Sometimes our lessons go exactly according to plan: students are active and engaged, they ask terrific questions, and, at the end, they’ve mastered the skills we wanted them to. And other times, things take a more interesting turn. We asked teachers to share lessons from their classrooms that had unexpected consequences, and here’s what they had to say.
I accidentally created the sugar police
I taught my 2nd graders how to find “hidden” forms of sugar in the ingredients of the foods they buy. I had more than one angry phone call from parents who were having a hard time at the grocery store after that. Seems the kids were fighting parents on sugary purchases. —Libby B.
I learned there’s such a thing as too much honesty
Taught the kiddos to always be honest with me. Now they will declare before they start their classes, “I didn’t do my homework because I didn’t feel like it.” —Ginny G.
I made a student cry so hard I had to call her mom
I read “Old Yeller” to my third grade class. I had one girl, my best friend’s child, cry so hard. I had to call her mom, and I said, “I’m sorry, but I think I broke Emma.” —Kiley T.
I inspired a future dictator
At the beginning of our WWII unit, I was teaching my 6th graders about the rise of dictators in Europe. One of my girls wanted to know how old you had to be to be a dictator. When I told her I didn’t think there was an age restriction, she replied, “Good! So I can start getting ready now, and by the time I graduate, I’ll be ready to take over the U.S. … and then the WORLD!” —Lee F.
I made silent reading not-so-silent
I read a Bad Guys book to my second graders under the document camera. They had to read all the words in bold with lots of expression. Now independent reading time is much louder. —Lisa S.
I taught kindergarteners how to be socialists
I was doing an extremely simplified role play of the three branches of government with kindergarteners. They passed laws socializing ice cream. I’ve rarely been prouder. —Eley E.
I wasted a 911 operator’s time
I taught my kids how to call 911, and one did after his dog peed on the carpet! I didn’t even think he caught on to the lesson. —Jen W.
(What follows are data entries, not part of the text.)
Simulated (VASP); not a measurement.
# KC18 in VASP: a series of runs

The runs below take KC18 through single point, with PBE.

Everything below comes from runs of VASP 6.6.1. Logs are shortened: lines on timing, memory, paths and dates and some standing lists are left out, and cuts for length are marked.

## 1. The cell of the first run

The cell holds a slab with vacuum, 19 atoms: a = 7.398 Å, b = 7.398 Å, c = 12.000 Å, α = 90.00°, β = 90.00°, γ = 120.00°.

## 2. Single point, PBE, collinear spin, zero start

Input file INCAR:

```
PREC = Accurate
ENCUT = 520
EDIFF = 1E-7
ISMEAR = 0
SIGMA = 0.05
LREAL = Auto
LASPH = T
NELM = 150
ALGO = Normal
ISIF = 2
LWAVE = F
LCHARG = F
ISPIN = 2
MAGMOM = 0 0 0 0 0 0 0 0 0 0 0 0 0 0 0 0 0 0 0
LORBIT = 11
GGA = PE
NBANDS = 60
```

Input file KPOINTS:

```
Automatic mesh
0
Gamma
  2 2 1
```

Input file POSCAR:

I was bombarded by plastic eyeballs
My prompt for students to pay attention was when I said, “Eyes to me.” On April 1st, one year, I gave the direction and was bombarded with numerous rubber eyeballs by 26 6th graders. They could not contain themselves, hooting and laughing. I sat there, head down, grinning from ear to ear. —Cyrene S.
I taught my students the most annoying joke ever
I taught my kindergarten ESL students a simple joke (because their jokes didn’t make sense) “Up high (high five)—Down low (low high five, but you move your hand away)—too slow!” They proceeded to do it to every adult they worked with for over a month but not get the words right. I created a monster 😬 and a lot of confusion for the adults. Sorry! —Christina K.
I inspired my students to stand up to the principal
Taught about the ’60s and the civil rights protest. Later that week, totally on their own and unknown to me, my second graders shut down lunch and refused to move over the banning of chocolate milk. Principal was not amused; I was so proud of them. —Cheryl S.